This is the main problem of the film. Mr. Chazelle seems always in a hurry to rush from one event to the next (a problem shared by many of his contemporaries, like J.J. Abrams’ approach to Star Wars: The Force Awakens), making the film monotonous, a matter of mechanics. For all its colorful decorations, La La Land is ultimately nothing more than a filmed scenario. Even all the big talk about the panoramic 2.55: 1 Cinemascope frame (which refers back to 1950s Hollywood, when the musical genre was already in decline) seems just another empty promise. Chazelle keeps all the visual information on one plane in the center of the frame. Moreover, the 2.55: 1 format is only a little bit wider than the standard and most common 2.35: 1 ratio.

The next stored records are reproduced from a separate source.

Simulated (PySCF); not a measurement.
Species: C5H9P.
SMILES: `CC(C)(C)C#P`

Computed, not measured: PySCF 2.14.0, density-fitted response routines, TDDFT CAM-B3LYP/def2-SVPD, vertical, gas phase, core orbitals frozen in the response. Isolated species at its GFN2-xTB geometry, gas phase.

My advice for Mr. Chazelle is to study the argument between Fritz Lang and Jerry Prokosch in the projection cabinet of Godard’s Le Mépris (1963) – perhaps, he’d better study Godard’s approach to the wide frame, too.

Jerry Prokosch: You’ve cheated me, Fritz. That’s not what is in that script.
Fritz Lang: It is!
[he pulls the script away from Jerry, who is attempting to grab it out of his hand]
Fritz Lang: Oh, no!
Jerry Prokosch: Get the script, Francesca.
[he reads the script and then changes his tone]
Jerry Prokosch: Yes, it’s in the script. But it’s not what you have on that screen.
Fritz Lang: Naturally, because in the script it is written, and on the screen it’s pictures. Motion picture, it’s called.

Of course, Mr. Chazelle knows this. La La Land is the highest grossing film of all the best picture Oscar nominees, but for one who cares deeply about the medium, I just hoped that maybe there was, between all the Prokosches, still a Fritz Lang left in Hollywood. However, this is not a matter of nostalgia. It is about the art and the craftsmanship of making a motion picture in Hollywood.